Ice Spontaneously booted today

     Ice, a machine which holds the /mail partition as well as mail, mx2, and some private virtual machines, spontaneously rebooted today.

     There would appear to be some stability issues in 5.7 yet.  I suspect these related to NFS as both ice and iglulik export major NFS partitions used by the rest of the machines here and the physical hosts which do not as well as the virtual machines which do not have all been stable.

     There were some major changes in the NFS v4.2 code in 5.7 which I hope, when adequately debugged, will result in better reliability so I’m not giving up on this kernel just yet but will keep up with point releases and try to identify in greater detail what is failing.

     Everything is back in service but I still need to check all the mounts.

Iglulik

     Iglulik, the host which hosts /home directories spontaneously booted about 3pm today.  I do not yet know what caused this.  I will need to re-check all the NFS mounts on the other hosts since invariably some of them fail to remount correctly.

Hosts NFS / NIS Mounts / Binding Verified

     Hosts NFS mounts have been checked and NIS bindings have been checked.  A few hosts failed to come up completely after reboot.  All of these problems have been resolved and all hosts are operational except for OpenSuse.

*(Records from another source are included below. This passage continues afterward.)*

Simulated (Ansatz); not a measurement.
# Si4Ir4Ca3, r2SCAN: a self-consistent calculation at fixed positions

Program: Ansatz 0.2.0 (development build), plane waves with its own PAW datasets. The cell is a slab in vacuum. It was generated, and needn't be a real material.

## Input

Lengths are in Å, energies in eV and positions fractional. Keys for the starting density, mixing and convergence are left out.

     OpenSuse has a problem with a library that breaks NIS.  I opened a ticket on this close to half a year ago.  If it is not resolved soon I am going to discontinue this host.

     If anyone has any suggestions for a better Linux distro, please e-mail them to nanook@eskimo.com.

     Thank you.

Reboots Complete – Still Checking Hosts

     The reboots are completed but I am about an hour behind schedule.

     Two things set me back.  First, SOMETHING installed dnsmasq on my stealth master DNS server.  It is a master that is hidden behind a firewall so that hackers can’t inject nastiness into it and then it supplies all the secondary servers with zone records.

     Because it has bind, it does not need dnsmasq.  Further, dnsmasq breaks bind IF it starts first because it uses the same network port (53) as bind thus blocking bind’s ability to attach to that port and function.

     So at some past point when I rebooted, about a week ago, zone records just now expired and all the secondary servers quit serving them, so when I went to ssh into the server, my workstation couldn’t find them (and neither could any external computer), thus it was broken for everyone but because I had posted about the reboots everyone was expecting an outage and nobody called so I was unaware until i tried to connect and then it took me a little while to figure out what the hell was going on.

     And then once that was resolved, one of Canonical’s engineers (the Ubuntu developers) asked me to try an experiment for them in order to try to nail down a problem with a apparmor profile for libvirtd, and that took additional time.

     Everything is rebooted now but I am still checking for proper NFS mounts and NIS binding of hosts to servers.

Server Reboots

     I am planning on rebooting physical hosts which will affect all services tonight starting at midnight.  I should be complete by about 12:30, and then another hour or so to check all the servers for proper NFS/NIS mounting/binding which is not 100% reliable under Linux.

Eskimo SSL Certificate

     We use a site-wide SSL certificate for our web and mail servers which we purchased from RAPIDSSL.

     About two years ago, they were bought out by an outfit called SECTIGO, and asses apparently decided to shut off the intermediate certificate server even though they still had acquired customers using those certificates and without providing ANY warning to those customers (US), at least this is the explanation I’ve gotten from Integraserver, the dealer I bought the certificate through. SSLShopper’s SSL checker tells me the intermediate server expired a day ago.

     Consequently you will get a message when you connect to our mail server saying unable to verify the authenticity.  The web server is still working because Apache allows us to configure the intermediate servers into it so it doesn’t rely on their servers but there is no such option with the mail servers.

     I am having the certificates re-issued to reflect the current intermediate servers and will install as soon as I receive it.

Physical Host Reboots

     Tonight I have to reboot physical hosts which various virtual machines and NFS file system hosts that hosts things like your mail spool and home directories.  I expect to start this around 12AM and the reboots should be completed by about 12:30 but it will take a few more hours to check all the client machines to be sure NFS properly remounted and NIS properly rebinds to the NIS servers.

Mail to Comcast

     A couple of days ago a customers account here was compromised about two PM and used to send about 40,000 spams out before I shut it down.  I managed to delete the majority of them from queue before they were processed but some  got through.

     In response, Comcast black listed out entire domain rather than the one customer all the spam came from.

     I’ve already talked to Comcast Security and have been told it will take them 24-72 hours to remove the block.  The ticket number is #NA250519982.